Washington State forward Josh Hawkinson, left, and UCLA guard Lonzo Ball go after the ball during the second half Wednesday in Pullman. (Young Kwak / Associated Press)
Washington State forward Josh Hawkinson, left, and UCLA guard Lonzo Ball go after the ball during the second half Wednesday in Pullman. (Young Kwak / Associated Press)

PULLMAN – Once again Washington State proved surprisingly sticky while a top-team tried to shake them. And once again the Cougars were just a little too sloppy to spring an upset, falling 95-79 to No. 11 UCLA on Wednesday in front of 4,109 fans in Beasley Coliseum.

The Cougars (11-11, 4-6 Pac-12) were competitive well into the second half earlier this season in games against No. 15 Oregon and No. 7 Arizona. They only trailed UCLA by five points with 12 minutes left in the game. But when WSU turned the ball over or missed shots, the Bruins capitalized as the Cougars were unable to keep the Bruins frontcourt from scoring at will.

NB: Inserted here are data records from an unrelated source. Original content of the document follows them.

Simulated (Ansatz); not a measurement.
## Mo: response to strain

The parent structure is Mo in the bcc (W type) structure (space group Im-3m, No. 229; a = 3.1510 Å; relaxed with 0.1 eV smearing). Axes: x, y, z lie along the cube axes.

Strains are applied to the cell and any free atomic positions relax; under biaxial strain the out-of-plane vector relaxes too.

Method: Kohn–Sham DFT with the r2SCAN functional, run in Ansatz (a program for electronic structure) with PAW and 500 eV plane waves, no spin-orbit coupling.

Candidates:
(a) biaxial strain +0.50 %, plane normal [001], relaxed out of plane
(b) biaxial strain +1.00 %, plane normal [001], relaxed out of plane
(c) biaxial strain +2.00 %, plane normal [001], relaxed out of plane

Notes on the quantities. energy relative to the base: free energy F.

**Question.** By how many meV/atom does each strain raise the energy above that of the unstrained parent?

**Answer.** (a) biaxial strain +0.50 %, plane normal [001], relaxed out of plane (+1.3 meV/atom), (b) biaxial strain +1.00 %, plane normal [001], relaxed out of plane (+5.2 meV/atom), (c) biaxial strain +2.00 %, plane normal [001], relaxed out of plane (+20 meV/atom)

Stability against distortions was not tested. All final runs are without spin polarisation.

“We’ve just got to push through,” WSU guard Ike Iroegbu said. “When you play a team like that, they do a good job of making plays off your mistakes and that’s what they did today.”

Ireogbu led the Cougars with 20 points on 8-of-12 shooting, and was helped out inside by center Conor Clifford, who added 16 points while making 8 of 9 shot attempts. Josh Hawkinson contributed 15 points and nine assists.

But the Cougars couldn’t stop the UCLA frontcourt duo of Thomas Welsh and TJ Leaf. Welsh made 8 of 10 shots, many uncontested midrange jumpers, to score 17 points. Leaf, a freshman who has already won two Pac-12 Player of the Week awards, dominated with 32 points on 14-of-18 shooting, while also collecting 14 rebounds.

His 32 points are the second most by a UCLA freshman.

“You pretty much give him the ball and get out the way,” said UCLA point guard Lonzo Ball, who had 14 points, seven rebounds and seven assists. “I see it all the time in practice. Tonight was one of those nights he had it going and we kept going to him.”

Cougars coach Ernie Kent blamed the loss, or at least the team’s inability to stay competitive over the game’s final 10 minutes, on mental fatigue as well as physical. And the Cougars did have the harder week leading into the game.

While UCLA (20-3, 7-3) had not played since the previous Wednesday’s loss to USC, whom the Cougars will host Saturday, WSU played two games last week, including a Sunday matchup from which they did not return to Pullman until the early hours of Monday morning.

“I wish we could have given them a better game just in the energy department,” Kent said. “That being said, we hung in there, we had some opportunities, but we never got over the hump to put some pressure on them in the second half. It seemed like when we got right there, there was a mental breakdown.”

Those mental breakdowns primarily manifested themselves on defense and in the passing game. The Bruins scored 50 points in the paint, not because they pounded the ball inside but because the Cougars could not close out on Leaf and Welsh’s short interior jump shots.

WSU turned the ball over 14 times on offense, which led to 22 UCLA points because the turnovers frequently came in the backcourt, as the Cougars guards had trouble handling double-teams they have been able to pass out of in the past.

But for WSU, which has not beaten a ranked since the last time UCLA came to Pullman (Jan. 3, 2016) there were some encouraging developments as they gave a top-15 team a scare for the second week in a row.

Wednesday’s game was WSU’s best-attended home game of the year, and for the first time this season the Cougars had a full student section.

“On one side of it, we’re getting better. The program’s better, we’re playing better, the crowd’s better, the energy’s better,” Kent said. “But on the other side of it, to beat that caliber of team you’ve got to really be on you game and be razor sharp. We just weren’t good enough tonight to put ourselves in position to have that opportunity.”